Myth: I need to pay a fee to register for the Diversity Visa Program.
Fact: It is completely free to register for the Diversity Visa Program. The US government does not charge a fee to register for the program, and you should not pay a visa consultant a fee to register on your behalf. Go to www.dvlottery.state.gov to sign up. It is free!
Myth: I can apply for the Diversity Visa Program more than once in the same year.
Fact: You may only apply for the Diversity Visa Program once in each program year. Individuals who submit multiple applications in the same year will be rejected and not considered for that year’s lottery.
Myth: I should use a consultancy to improve my chances of getting a student visa.

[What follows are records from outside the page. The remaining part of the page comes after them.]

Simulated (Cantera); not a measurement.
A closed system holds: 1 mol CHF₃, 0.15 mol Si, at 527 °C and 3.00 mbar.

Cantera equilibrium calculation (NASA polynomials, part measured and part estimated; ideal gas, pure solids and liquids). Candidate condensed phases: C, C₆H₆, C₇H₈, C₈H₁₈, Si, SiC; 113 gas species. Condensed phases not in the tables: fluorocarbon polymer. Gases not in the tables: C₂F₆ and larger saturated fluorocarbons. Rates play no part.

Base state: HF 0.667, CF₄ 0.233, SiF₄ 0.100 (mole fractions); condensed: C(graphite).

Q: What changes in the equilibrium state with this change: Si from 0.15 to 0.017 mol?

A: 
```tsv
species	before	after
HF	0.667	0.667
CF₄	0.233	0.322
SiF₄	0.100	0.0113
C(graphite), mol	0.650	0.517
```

Fact: We strongly urge applicants not to use a visa consultancy when choosing a university or submitting a student visa (“F1”) application. Consultancies are mainly concerned with taking your money, not providing you with good advice about the best university for you or how to apply for a student visa. We recommend students visit the United States Education Foundation (USEF) for information on applying to US universities: http://usefnepal.org
Myth: Getting approved for a visa is all luck and depends on the mood of the Consular Officer
Fact: Decisions about US visas are based in U.S. law, not on the mood of the Consular Officer, the time of day, or any of the many other myths about the US visa process. All of our Consular Officers are highly trained and apply the same legal standards when making a decision about a visa.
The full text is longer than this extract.